The Frame of Corporate Reputation
There seems to be consensus that corporate reputation is an intangible asset that holds potential for business. This is not the case with the methodologies used, the variables selected, and especially with regard to the alleged causal link between corporate reputation and social responsibility.
In a society where structures are less and less vertical and increasingly networked, where a more holistic perspective is taken and the public is more educated about the financial, social and environmental impacts of firms, the results provided by corporate reputation studies are being called into question by some business practices. In the opposite sense, some companies seem to be immune to the negative perceptions of their stakeholders.
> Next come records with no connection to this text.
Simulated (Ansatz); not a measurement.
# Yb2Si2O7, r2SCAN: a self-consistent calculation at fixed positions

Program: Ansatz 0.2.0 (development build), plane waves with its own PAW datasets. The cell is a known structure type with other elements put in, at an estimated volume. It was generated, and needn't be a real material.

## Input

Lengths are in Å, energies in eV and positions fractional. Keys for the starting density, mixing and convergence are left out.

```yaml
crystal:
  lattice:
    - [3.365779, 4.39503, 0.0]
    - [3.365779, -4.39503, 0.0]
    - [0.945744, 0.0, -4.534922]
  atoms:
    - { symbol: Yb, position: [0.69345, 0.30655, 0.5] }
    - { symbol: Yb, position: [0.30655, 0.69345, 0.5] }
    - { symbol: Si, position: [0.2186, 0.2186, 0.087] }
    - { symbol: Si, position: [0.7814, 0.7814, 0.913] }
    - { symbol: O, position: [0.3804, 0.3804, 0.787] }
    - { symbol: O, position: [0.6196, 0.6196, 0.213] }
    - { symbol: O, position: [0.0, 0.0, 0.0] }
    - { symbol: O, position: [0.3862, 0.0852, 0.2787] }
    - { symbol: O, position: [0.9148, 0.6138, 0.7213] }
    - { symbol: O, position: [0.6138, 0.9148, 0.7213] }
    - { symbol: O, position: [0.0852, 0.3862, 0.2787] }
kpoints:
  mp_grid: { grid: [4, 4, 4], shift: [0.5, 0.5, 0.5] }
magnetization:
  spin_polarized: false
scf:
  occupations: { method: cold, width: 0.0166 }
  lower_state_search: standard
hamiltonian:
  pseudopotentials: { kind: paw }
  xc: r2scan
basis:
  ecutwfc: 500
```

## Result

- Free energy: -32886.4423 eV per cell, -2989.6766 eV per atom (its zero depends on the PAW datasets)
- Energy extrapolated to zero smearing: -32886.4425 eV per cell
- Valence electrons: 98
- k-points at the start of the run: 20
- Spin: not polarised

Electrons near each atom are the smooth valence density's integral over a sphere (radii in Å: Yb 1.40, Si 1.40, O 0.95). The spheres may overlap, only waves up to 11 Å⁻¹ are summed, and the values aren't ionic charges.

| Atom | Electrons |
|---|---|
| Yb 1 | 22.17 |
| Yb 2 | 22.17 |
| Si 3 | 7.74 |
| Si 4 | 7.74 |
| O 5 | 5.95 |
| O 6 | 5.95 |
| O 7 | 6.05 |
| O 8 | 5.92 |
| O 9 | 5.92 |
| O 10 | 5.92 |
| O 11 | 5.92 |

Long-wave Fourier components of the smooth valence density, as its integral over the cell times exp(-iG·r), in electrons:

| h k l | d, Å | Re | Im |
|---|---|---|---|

Several colleagues opened this debate a few months ago in a series of articles: “Schumpeter” from The Economist “What’s in a name? Why companies should worry less about their reputations”; Alberto Andreu in ““Sobre Schumpeter y su (limitada) visión de la reputación de las empresas” and its sequel “La mala reputación de la reputación corporativa (a vueltas con Schumpeter y otros blogueros “ and Antonio Vives with several articles including “¿Reputación como fin o como resultado de la RSE?“.
I refer to all of them due to their undeniable interest. However, I will summarize the context of this discussion in the words of Antonio Vives, whose thoughts are in line with the thesis of the Blog in The Economist: “Reputation is not synonymous with accountability. There is no direct relationship between responsibility and reputation. It depends on the communication received from all parties involved and how it is processed. The company “manages” these last parts to its benefit.” His articles contain very interesting opinions that I would like to share here, such as:
- Reputation is made up of many different issues,
- Reputation is overrated and there does not seem to be a clear causal relationship between reputation and its influence on businesses and consumers,
- And as a corollary, the best way to handle reputation is reputation management.
This debate is even more important in the depths of the current crisis, where the true effectiveness of reputation can be tested. The heightened critical awareness of all stakeholders has stripped corporate reputation of some of its ornaments and it has been affected by the contagion effect of country risk. Both of these factors have called into question traditional measurement methodologies although interesting efforts are being made to reach new a consensus and deploy them in the enterprise.
Company reputation is the perception that the public has of the activities it performs and in a very objective and accurate definition Villafañe states that corporate reputation is “the recognition of corporate behaviour by a company’s stakeholders based on how well it complies with its commitments in relation to its customers, employees, shareholders, and the community at large.”(1)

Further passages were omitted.